Merge pull request kubernetes#128334 from mimowo/job-windows-e2e-test

k8s-ci-robot · web-flow · commit 7529696b59be · 2024-10-30T11:21:25.000Z
Job Pod Failure policy refactor e2e test using exit codes
diff --git a/test/e2e/apps/job.go b/test/e2e/apps/job.go
@@ -146,10 +146,10 @@ var _ = SIGDescribe("Job", func() {
 	/*
 		Testname: Ensure pod failure policy allows to ignore failure matching on the exit code
 		Description: This test is using an indexed job. The pod corresponding to each index
-		creates a marker file on the host and runs 'forever' until evicted. Once
-		the marker file is created the pod succeeds seeing it on restart. Thus,
-		we trigger one failure per index due to eviction, so the Job would be
-		marked as failed, if not for the ignore rule matching on exit codes.
+		creates a marker file on the host and fails. Once the marker file is
+		created the pod succeeds seeing it on restart. Thus, we trigger one
+		failure per index, so the Job would be marked as failed, if not for the
+		ignore rule matching on exit codes.
 	*/
 	ginkgo.It("should allow to use a pod failure policy to ignore failure matching on exit code", func(ctx context.Context) {
 		// We set the backoffLimit = numPods-1  so that we can tolerate random
@@ -165,53 +165,22 @@ var _ = SIGDescribe("Job", func() {
 		framework.ExpectNoError(err)
 
 		ginkgo.By("Creating a job")
-		job := e2ejob.NewTestJobOnNode("notTerminateOncePerIndex", "evicted-pod-ignore-on-exit-code", v1.RestartPolicyNever, parallelism, completions, nil, backoffLimit, node.Name)

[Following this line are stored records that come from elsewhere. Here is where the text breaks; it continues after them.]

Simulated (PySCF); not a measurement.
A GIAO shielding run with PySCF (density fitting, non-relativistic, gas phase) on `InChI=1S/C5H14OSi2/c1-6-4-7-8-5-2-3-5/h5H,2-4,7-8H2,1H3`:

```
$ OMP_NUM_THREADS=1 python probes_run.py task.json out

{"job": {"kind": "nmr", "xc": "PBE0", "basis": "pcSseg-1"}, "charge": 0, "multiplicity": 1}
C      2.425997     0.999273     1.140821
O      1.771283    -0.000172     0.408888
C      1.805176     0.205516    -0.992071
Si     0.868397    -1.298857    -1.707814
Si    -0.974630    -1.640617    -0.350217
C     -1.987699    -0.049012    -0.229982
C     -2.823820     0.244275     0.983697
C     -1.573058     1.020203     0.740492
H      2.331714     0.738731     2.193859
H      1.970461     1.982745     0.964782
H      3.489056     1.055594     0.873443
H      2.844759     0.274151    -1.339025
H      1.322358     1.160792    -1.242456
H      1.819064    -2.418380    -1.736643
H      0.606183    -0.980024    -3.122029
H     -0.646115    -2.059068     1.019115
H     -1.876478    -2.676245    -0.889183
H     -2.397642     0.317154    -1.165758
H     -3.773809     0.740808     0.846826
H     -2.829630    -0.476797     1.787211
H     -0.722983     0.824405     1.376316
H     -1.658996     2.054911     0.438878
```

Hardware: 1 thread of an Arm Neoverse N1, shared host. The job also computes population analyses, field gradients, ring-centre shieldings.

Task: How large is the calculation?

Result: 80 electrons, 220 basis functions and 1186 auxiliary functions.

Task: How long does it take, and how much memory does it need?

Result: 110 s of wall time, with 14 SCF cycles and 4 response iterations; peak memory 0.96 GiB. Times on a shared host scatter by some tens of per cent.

+		job := e2ejob.NewTestJobOnNode("failOncePerIndex", "fail-pod-ignore-on-exit-code", v1.RestartPolicyNever, parallelism, completions, nil, backoffLimit, node.Name)
 		job.Spec.CompletionMode = ptr.To(batchv1.IndexedCompletion)
 		job.Spec.PodFailurePolicy = &batchv1.PodFailurePolicy{
 			Rules: []batchv1.PodFailurePolicyRule{
 				{
-					// Ignore the pod failure caused by the eviction based on the
-					// exit code corresponding to SIGKILL.
 					Action: batchv1.PodFailurePolicyActionIgnore,
 					OnExitCodes: &batchv1.PodFailurePolicyOnExitCodesRequirement{
 						Operator: batchv1.PodFailurePolicyOnExitCodesOpIn,
-						Values:   []int32{137},
+						Values:   []int32{42},
 					},
 				},
 			},
 		}
 		job, err = e2ejob.CreateJob(ctx, f.ClientSet, f.Namespace.Name, job)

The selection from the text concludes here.